There is a soupcon of mystery about Ranjani Shettar. Playing around the corners of the mouth of the 35-year-old talented sculptor, whose works continue to create a buzz amongst the international cognoscenti of the blue chip art world, is a hesitant, but knowing smile. It is the smile of a person in a private conversation with the self. She listens intently to the questions. But it is clear that her mind is elsewhere – already working out in her mind what she will make next. As she puts it: “Sometimes, I dream consciously. I let my mind wander off and come back with an idea.”

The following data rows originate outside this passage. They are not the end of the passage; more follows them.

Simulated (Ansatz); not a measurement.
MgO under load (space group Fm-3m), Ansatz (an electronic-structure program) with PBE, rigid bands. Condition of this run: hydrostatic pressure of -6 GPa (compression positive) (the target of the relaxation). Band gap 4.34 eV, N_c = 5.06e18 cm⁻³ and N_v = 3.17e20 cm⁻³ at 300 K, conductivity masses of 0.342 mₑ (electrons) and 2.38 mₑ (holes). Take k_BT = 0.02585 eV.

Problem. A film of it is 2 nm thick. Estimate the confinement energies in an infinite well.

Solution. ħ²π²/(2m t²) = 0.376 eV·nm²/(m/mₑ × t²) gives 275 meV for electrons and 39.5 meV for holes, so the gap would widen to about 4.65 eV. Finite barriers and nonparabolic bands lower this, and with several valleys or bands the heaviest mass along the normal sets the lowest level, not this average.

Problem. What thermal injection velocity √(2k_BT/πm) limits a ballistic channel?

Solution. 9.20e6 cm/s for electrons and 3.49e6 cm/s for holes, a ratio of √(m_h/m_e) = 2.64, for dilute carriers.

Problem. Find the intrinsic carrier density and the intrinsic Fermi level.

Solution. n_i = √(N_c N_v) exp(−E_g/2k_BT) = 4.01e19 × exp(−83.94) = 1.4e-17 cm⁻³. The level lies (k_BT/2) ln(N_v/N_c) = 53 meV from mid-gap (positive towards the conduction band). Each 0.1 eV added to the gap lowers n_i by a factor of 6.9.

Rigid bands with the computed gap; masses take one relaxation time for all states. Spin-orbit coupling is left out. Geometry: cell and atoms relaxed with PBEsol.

We are sitting in the elegantly pristine Talwar Gallery in New Delhi; there is a Talwar Gallery in New York. It is the last day of Shettar’s exhibition Present Continuous, which she has come to disassemble. Clearly, her mesmerising and deceptively frail abstract sculptures and installations are more than just mere works of art for her. Later, when she walks me through the exhibition I realise that these are the external manifestations of both her interior world and the environment which she has chosen to live and work in. The umbilical cords with the sculptures not quite snapped as she lingers – almost maternally – over each of them.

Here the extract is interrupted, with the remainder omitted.